By Maria Kalamatas | May 16, 2025
Doha —
They were once the golden corridor between Asia and Europe. Today, Gulf carriers are recalibrating—quietly, but significantly.
Faced with higher fuel prices, regional congestion, and aircraft reassignments, several major players in the Middle East are restructuring their air cargo routes in 2025. The changes are subtle: fewer bellyhold slots on passenger routes, more dedicated freighters repositioned toward Africa and South America.
“We’re not pulling out—we’re optimizing,” said a senior freight planner from a leading Gulf airline. “You go where the margins still make sense.”
What’s driving it isn’t just economics. It’s the ripple effect of global imbalances: capacity shortages in Southeast Asia, stronger intra-Africa demand, and ongoing bottlenecks in European handling facilities.
Freight volumes from Hong Kong and Bangkok that used to flow through Dubai or Doha are now being split—some moving through Nairobi or Jeddah instead. Connections are shifting.
Forwarders are adapting. Some are consolidating mid-haul contracts. Others are turning to hybrid models: combining air-sea or air-rail to stabilize transit times where direct routes are no longer reliable.

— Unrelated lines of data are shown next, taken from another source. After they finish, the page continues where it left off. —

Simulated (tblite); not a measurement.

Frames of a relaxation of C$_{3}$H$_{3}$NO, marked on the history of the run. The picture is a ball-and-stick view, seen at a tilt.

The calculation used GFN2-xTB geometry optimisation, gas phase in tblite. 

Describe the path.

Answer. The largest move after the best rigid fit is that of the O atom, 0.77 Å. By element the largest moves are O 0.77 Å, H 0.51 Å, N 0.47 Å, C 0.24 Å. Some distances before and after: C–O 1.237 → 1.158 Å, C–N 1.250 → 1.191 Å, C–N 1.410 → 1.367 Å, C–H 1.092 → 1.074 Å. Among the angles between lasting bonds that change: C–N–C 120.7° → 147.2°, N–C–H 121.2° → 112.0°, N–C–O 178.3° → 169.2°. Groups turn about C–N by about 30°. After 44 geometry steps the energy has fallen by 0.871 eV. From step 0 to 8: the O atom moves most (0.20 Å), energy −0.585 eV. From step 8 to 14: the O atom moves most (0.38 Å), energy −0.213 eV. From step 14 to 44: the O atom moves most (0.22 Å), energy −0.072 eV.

The change is also pressuring smaller airports. As mega-hubs prioritize high-yield routes, secondary gateways in the Gulf—like Sharjah or Muscat—are absorbing new demand but without proportional infrastructure growth.
The result? A Middle Eastern air freight network that’s evolving not by design, but by necessity.
And as carriers reallocate capacity month by month, shippers are learning a new rule: in 2025, agility matters more than geography.